There is little review over the provisions which have changed the payment regimes in the construction industry

Ryan Greening

With the enactment of the Local Democracy Economic Development and Construction Act 2009 over three and a half years ago, there is surprisingly little review over the provisions which have fundamentally changed the payment regimes in the construction industry.

It is hopefully widely known by now that the new Act has changed how the payment sum can be determined and what information is required within the payment notice and any pay less notice.

Turning first to how the payment notice operates. This notice requires the sum considered to be due to be specified along with the basis on which the sum is calculated. There is largely no difference here from the old Act.
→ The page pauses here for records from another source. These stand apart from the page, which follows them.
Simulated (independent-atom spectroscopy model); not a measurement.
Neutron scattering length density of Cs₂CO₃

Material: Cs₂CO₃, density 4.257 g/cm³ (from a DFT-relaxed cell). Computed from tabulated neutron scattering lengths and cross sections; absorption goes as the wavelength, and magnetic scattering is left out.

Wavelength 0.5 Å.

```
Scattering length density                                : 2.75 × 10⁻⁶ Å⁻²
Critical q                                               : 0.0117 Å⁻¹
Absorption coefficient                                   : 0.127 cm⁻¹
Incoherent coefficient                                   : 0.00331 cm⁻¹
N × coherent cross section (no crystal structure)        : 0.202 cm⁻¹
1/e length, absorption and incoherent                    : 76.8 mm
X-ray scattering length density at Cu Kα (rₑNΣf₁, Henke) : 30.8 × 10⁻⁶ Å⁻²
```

However, where things start to become very different is section 110B(4) whereby if the payee (the person claiming) was required to submit an interim account prior to a due date, and the payer (the person paying) does not issue a compliant payment notice, then it is deemed that the payee has issued a default payment notice. The only way a payer can retrieve this situation is to issue a pay less notice, as otherwise the entire sum of that default notice is generally found to be due.

The pay less notice (previously a withholding notice) is now required to specify the sum that the payer considers to be due and the basis on which the sum is calculated. Previously a withholding notice had to specify the amount to be withheld and the ground or grounds for such withholding.

The first judgment that we saw was Matthew Harding (t/a M J Harding Contractors) vs Gary George Leslie Paice and Kim Springall (November 2014) which was issued in regards to the correct valuation of works at termination of the contractor’s employment. The particular provisions at issue concerned “the amount properly due in respect of the account”.

The project involved no less than four adjudications but the case only reviewed numbers three and four. In summary, the contractor made an application to value the works at termination to which no payment certificate or pay less notice was issued by the employer. In adjudication number three the contractor was awarded the amount of his application. The employer launched adjudication number four in order to determine the amount properly due and the contractor resisted on jurisdictional grounds. It was found that the provisions of termination are very different from the interim payment provisions and hence it was right for the sum properly due to be assessed by the adjudicator in number four.

The second judgment was ISG Construction Ltd vs Seevic College (December 2014) which found that under a JCT contract the absence of any payment notice and/or pay less notice by the employer amounted to acceptance of the value of the contractor’s interim application.

The third judgement was Galliford Try Building Ltd vs Esturan Ltd (February 2015) which largely affirmed the above decision of ISG. The judge stated “This means that the employer cannot bring a second adjudication to determine the value of the work at the valuation date of the interim application in question. But it does not mean any more. There is nothing to prevent the employer challenging the value of the work on the next application”.

In summary therefore, under the JCT contracts it appears that for interim applications without a payment notice and/or a pay less notice, the payer is obligated to pay the amount of the payees application. The situation is only different at termination (and presumably final account) whereby the provisions require an assessment of the amount properly due.